Over the past few months, Ford CEO Jim Farley has given us plenty of hints as to what we can expect from future Ford EVs, which are slated to begin launching in 2025. These second-generation models will ride on dedicated platforms with unique exterior styling, will be simple and fully updatable, and utilize futuristic features, as well as require far less labor to produce than their ICE counterparts.. However, one thing that doesn’t seem likely to be used in future Ford EVs are large battery packs, according to CEO Jim Farley.
“So we’re learning that actually we have to challenge ourselves to use the battery more creatively than just move the vehicle,” Farley said while speaking at the recent Morgan Stanley Sustainable Finance Summit. “I think that’s really important. And I don’t think the competitors have figured that out yet. The other thing is that our industry is obsessed with large batteries because the customers are worried about range anxiety. And really, we think the solution is actually not a big battery. It’s a small possible battery for competitive range, because humans normally taking a long trip are going to stop after 200 to 300 miles. So actually, if you can fast charge and get another 200 miles in 10 minutes, that’d be better than having a 500-mile range battery, which costs like $30,000 extra.”

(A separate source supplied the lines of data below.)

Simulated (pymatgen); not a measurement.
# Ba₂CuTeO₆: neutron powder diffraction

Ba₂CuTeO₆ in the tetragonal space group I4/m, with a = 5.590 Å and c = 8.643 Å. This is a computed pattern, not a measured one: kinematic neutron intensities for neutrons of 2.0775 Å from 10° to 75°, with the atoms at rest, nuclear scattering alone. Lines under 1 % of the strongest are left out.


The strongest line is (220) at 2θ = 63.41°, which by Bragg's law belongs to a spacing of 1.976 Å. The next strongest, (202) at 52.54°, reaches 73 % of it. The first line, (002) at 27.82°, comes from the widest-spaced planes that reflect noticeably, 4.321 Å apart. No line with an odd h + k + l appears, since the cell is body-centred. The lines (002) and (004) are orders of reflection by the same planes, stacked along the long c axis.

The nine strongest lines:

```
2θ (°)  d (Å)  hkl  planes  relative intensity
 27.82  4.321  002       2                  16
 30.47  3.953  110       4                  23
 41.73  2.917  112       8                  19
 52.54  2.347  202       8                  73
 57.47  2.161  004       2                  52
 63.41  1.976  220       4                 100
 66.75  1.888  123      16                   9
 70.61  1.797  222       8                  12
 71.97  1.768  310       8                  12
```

These comments go hand-in-hand with some details recently provided by Doug Field, Ford’s chief advanced product development and technology officer, regarding the automaker’s upcoming three-row EV crossover for the U.S., which is expected to be the Ford Explorer EV. Field noted that this model will offer a 350-mile range, all with minimal range loss at highway speeds from a battery that’s smaller, lighter, and cheaper than current units.
Additionally, the Explorer EV will reportedly offer customers features such as Pro Power Onboard and a large useable frunk, and will also signify the automaker’s move away from two-row ICE crossovers in general.